Columns.LOSS_MASK is used to denote environment steps that are virtual, or otherwise shouldn’t be used for weight updates. But the purpose of including masked steps at all seems to be for the sake of the GAE. Why doesn’t the GAE simply discard these masked steps when it’s done, instead of having the learner run computations on them and then discard the resulting gradients when the mask is applied?
Put another way, why not run the following pseudocode in a connector that is applied after GeneralAdvantageEstimation finishes computing value targets and advantages?
for agent in batch:
agent_batch = batch[agent]
loss_mask = agent_batch[Columns.LOSS_MASK]
# drop loss mask from agent's batch
del agent_batch[Columns.LOSS_MASK]
for key in agent_batch:
# discard masked steps before passing data to learner
agent_batch[key] = agent_batch[key][loss_mask]
We could then strip out the possibly_masked_mean logic in the learner.
RLlib keeps masked steps (e.g., those added by AddOneTsToEpisodesAndTruncate for bootstrapping) in the batch so that the GAE computation can use them for value estimation, but then applies Columns.LOSS_MASK during loss calculation to ensure only valid steps contribute to gradients. This design allows the batch to maintain correct sequence alignment and padding (especially for RNNs/LSTMs), and ensures that all tensors remain the same shape, which is important for efficient batching and parallelization. Stripping out masked steps before the learner would break this alignment and complicate handling of stateful models and multi-agent cases, which is why the mask is applied during loss computation instead of physically removing the steps from the batch. See ppo_torch_learner.py and add_one_ts_to_episodes_and_truncate.py for details.
If you want more detail on the technical reasons or alternatives, let me know.
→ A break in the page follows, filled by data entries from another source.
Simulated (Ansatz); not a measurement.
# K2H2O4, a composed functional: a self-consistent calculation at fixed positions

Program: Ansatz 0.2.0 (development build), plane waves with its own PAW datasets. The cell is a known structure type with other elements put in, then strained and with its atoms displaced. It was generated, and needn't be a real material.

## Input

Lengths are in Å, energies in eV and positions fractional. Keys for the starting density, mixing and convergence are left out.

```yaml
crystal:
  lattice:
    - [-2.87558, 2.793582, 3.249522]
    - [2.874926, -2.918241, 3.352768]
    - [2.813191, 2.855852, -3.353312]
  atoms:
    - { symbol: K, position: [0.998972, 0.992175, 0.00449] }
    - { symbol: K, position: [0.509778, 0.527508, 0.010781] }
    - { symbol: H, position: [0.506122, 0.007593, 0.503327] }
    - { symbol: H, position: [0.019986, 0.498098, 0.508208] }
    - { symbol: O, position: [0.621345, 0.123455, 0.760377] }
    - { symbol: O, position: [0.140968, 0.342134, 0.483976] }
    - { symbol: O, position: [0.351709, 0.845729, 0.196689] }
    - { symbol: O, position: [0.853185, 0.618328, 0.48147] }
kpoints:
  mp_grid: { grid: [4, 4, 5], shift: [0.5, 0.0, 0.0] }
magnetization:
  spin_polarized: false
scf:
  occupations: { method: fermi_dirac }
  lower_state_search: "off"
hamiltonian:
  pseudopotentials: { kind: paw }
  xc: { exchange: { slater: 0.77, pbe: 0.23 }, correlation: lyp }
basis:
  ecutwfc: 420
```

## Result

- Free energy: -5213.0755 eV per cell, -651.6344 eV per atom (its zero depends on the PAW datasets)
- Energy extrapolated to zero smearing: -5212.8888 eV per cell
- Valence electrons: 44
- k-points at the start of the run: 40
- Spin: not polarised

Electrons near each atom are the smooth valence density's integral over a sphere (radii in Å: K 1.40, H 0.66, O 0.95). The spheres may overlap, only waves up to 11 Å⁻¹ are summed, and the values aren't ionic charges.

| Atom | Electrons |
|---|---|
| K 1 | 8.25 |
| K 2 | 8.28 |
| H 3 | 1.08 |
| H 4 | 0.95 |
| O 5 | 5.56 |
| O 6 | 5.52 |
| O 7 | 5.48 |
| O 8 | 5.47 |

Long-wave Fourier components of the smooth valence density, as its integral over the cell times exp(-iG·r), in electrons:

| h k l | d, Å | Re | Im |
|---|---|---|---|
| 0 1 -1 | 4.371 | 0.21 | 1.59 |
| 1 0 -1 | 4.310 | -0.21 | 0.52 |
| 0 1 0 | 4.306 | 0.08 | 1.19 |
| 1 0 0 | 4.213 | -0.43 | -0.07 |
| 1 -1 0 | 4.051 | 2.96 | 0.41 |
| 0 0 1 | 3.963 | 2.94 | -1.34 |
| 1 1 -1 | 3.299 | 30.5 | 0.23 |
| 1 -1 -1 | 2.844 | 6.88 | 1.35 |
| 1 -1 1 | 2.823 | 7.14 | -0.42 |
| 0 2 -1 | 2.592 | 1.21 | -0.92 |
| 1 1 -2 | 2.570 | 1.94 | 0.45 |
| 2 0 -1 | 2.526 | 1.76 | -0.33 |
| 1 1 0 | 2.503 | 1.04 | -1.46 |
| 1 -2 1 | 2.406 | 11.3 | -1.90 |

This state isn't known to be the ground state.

I’ve interacted heavily with both of those files, and I don’t really see how they depend on masked steps not being removed. An LSTM or a transformer certainly wouldn’t want virtual steps mixed into its state calculation or attention calculations, as that would break consistency with the original action distributions (I don’t think this comes up in any of the production code, though - virtual steps only appear after all legitimate ones in an episode).